Isoxya plugin: Elasticsearch 2.0 open-source preview

2020-10-01 · Isoxya

Hot on the heels of this week releasing an open-source preview of Isoxya plugin: Crawler HTML 2.0—a processor plugin for Isoxya web crawler—I’m pleased to announce Isoxya plugin: Elasticsearch 2.0 open-source (BSD 3-Clause) preview. This is the first preview of a streamer plugin using the JSON interfaces planned for Isoxya 2, intended to be compatible with both the open-source ‘community’ and closed-source ‘enterprise’ editions.

You can also take a look at how the new Isoxya plugins page is developing, with examples of the JSON payloads and links to the source code.

what is it?

Isoxya plugin: Elasticsearch uses Isoxya 2 JSON interfaces to stream data into an Elasticsearch cluster, making it possible to query using all the normal features provided by Elasticsearch and Kibana. Using this, it’s possible to build entirely new applications on top of Isoxya—including search engines and SEO products!

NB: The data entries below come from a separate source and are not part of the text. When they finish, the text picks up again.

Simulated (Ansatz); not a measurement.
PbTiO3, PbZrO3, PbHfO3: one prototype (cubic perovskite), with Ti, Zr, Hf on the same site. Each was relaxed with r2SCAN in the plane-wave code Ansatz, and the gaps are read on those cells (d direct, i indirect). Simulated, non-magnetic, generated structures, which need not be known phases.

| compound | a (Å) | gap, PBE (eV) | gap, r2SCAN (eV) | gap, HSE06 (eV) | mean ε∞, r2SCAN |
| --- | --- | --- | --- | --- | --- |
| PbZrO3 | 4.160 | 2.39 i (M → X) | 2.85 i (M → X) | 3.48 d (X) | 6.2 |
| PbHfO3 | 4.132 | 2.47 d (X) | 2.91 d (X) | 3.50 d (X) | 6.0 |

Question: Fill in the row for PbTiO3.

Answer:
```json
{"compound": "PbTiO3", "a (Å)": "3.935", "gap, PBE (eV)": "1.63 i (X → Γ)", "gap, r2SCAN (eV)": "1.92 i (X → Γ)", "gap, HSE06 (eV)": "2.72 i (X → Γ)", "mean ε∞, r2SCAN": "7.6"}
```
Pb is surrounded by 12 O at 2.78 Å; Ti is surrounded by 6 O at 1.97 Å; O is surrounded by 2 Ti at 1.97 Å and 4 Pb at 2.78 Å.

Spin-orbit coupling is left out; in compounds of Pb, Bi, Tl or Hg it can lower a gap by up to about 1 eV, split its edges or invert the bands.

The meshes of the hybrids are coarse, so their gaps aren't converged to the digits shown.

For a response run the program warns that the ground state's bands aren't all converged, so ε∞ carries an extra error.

However, since Isoxya supports both processor and streamer plugins using the Isoxya interfaces, it’s not actually necessary to use this plugin at all, opening up the possibility of streaming to different datastores such as PostgreSQL, Apache Hadoop, or AWS Redshift instead—or even not persisting the data at all, and connecting it to a web app using WebSockets, or alternatively to some alerting system.

what does it support?

  • index auto-creation using organisation and date isoxya.f9b4a163-36a8-4b25-8958-d58e52a1a5bd.2019-05-01

  • insert using Elasticsearch Bulk API Content-Type: application/x-ndjson

  • deterministic auto-generated document ids 9c8100c7642a06acc892c9696e55789ec0dd67ad0dee06a5c378343b5e47a969.1

  • one-to-many support for crawled pages which result in multiple documents, based on plugin tag org_proc.tag: spellchecker

  • document metadata for position within sequence data_i, data_n

  • variable request limit REQ_LIM

is it ready?

Not quite yet, no; this is a preview of what is planned for this plugin in Isoxya 2. However, it’s based on stable Isoxya 1.5, which has reached a consistent interface, and which has already been used for crawling many live sites on the internet. There might be a couple of small changes to the JSON interfaces coming as work on Isoxya 2 progresses—likely just additional keys in JSON objects or small renames—but overall the preview code released today should give a pretty good idea of what it’s going to look like.

There is some more plugin code to work through, and it will soon be time to start going through the Isoxya API itself, splitting out from the existing Isoxya 1.5 enterprise edition, updating, documenting, and partly open-sourcing it to create the Isoxya 2.0 community edition. Stay tuned!